If we consider a set of three numbers a, b and c which are in AP, we know that a + c =2b. Now, if they are in GP, a*c =b^2.

Now we have to see if it is possible to have three numbers satisfy both the equations.

If we express a as 2b - c and replace it in a*c = b^2, it gives us (2b-c)*c = b^2

=> 2bc – c^2 = b^2

=> b^2 + c^2 – 2bc =0

=> (b-c) ^2 =0

=> b = c

Also, as a = 2b-c = 2c-c = c

we find that all the three number have to be equal.

**So a set of three numbers which are in AP as well as GP are a set of three equal numbers.**

Let us see algebraically, whether this is possible.

Let a, b and c be 3 numbers which are in both AP and GP.

Since the numbers are in AP, a+c = 2b.........(1)

Since the numbers are in GP , ac = b^2 ......(2).

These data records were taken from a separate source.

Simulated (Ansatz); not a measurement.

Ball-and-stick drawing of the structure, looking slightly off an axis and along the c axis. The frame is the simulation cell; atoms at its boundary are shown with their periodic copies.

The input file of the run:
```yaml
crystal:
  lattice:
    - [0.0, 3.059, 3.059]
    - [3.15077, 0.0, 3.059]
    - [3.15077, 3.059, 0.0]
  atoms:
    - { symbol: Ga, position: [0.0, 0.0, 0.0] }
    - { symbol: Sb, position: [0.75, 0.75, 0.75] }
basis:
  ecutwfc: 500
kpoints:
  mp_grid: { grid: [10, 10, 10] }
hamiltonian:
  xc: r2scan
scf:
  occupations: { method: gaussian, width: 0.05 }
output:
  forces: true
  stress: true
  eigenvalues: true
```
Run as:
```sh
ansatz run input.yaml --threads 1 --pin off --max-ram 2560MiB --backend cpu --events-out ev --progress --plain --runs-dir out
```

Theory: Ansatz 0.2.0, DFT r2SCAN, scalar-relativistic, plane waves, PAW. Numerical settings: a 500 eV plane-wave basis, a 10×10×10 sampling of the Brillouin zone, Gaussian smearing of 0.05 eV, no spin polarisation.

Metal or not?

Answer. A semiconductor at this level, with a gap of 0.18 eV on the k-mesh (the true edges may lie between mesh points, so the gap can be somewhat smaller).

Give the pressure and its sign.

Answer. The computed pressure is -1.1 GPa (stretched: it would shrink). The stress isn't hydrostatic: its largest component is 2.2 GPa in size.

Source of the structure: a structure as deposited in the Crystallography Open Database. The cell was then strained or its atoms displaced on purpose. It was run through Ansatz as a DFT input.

From (1), c = 2b-a, Substitute 2b-c for c in (2):

a(2b-a) = b^2.

Therefore b^2- 2ab + a^2 = 0

Or (b-a)^2 = 0.

Or a = b.

Or (a,b,c ) = (a,a,a,).

That implies the common diffrence = a-b = 0 and the common ratio is b/a = 1.

Under the special case, a,a and a are an AP with common diffrence d = 0 and a,a and a are in GP with common diference d =1.